Alright, so, I have vector field: $F=[p(x,y), q(x,y)]=[y^3+e^{x^2}, x^3+{\tan}^2y]$. I need to calculate $\oint_Lpdx+qdy$, where $L: x^2+y^2+4y=0$. I transform it to $x^2 + (y+2)^2 = 4$, i.e. a circle with $r=2$ with origin at $(0,-2)$. The circle is "positively oriented", so I guess the integral should be going in counterclockwise direction.
The lecture from which this example assignment comes from introduces line integral and Green's theorem. Given presence of $e^{x^2}$, using the theorem is a must.
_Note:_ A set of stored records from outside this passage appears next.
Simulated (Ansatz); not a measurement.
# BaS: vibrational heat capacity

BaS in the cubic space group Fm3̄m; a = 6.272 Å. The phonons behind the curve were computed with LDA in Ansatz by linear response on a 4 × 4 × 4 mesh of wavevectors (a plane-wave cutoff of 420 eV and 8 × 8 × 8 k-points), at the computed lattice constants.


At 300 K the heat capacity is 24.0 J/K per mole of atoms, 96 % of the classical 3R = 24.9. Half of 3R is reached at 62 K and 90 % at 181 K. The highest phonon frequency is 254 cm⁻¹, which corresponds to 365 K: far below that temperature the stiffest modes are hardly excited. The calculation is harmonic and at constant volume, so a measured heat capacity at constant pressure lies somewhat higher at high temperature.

Thus: $$\oint_Lpdx+qdy = \iint_D (\frac{\partial{q}}{\partial{x}}-\frac{\partial{p}}{\partial{y}})dxdy = \iint_D(3x^2-3y^2)dxdy$$ I then try to change cooridnates to polar. \begin{equation} \begin{cases} x &= R\cos{\varphi} \\ y + 2 &= R\sin{\varphi} \\ \end{cases} \end{equation} After subsituting the circle equation, $R=2$. Then I define $D$ area: \begin{equation} D = \begin{cases} r \in (0, 4) \\ \varphi \in (\pi, 2\pi) \\ \end{cases} \end{equation} Back to double integral:
$$\int_\pi^{2\pi}\int_0^4(3(2\cos\varphi)^2-3(2\sin\varphi-2)^2)rdrd\varphi$$ Aaaaand, apparently after verifying with WolframAlpha, I have already failed here. The answer after solving the double integral should be $72\pi$. I get something like $-382-288\pi$ (might be inaccurate, writing from memory). Can you help me find the problem? I suspect I'm being dumb about the polar coordinate substitution, or $r$ has wrong range, or Jacobian is wrong
The limits for $\;r\;$ are $\;0\le r\le -4\sin\phi\;$ , so the integral's
$$\int_\pi^{2\pi}d\phi\int_0^{-4\sin\phi}3r^3(\cos^2\phi-\sin^2\phi)dr=\int_\pi^{2\pi}d\phi\int_0^{-4\sin\phi}3r^3(\cos^2\phi-\sin^2\phi)\,dr=$$
$$=3\int_\pi^{2\pi}\cos2\phi\,d\phi\,\,\frac14(-4\sin\phi)^4=192\int_\pi^{2\pi}\cos2\phi\,\sin^4\phi\,d\phi=- 48\pi$$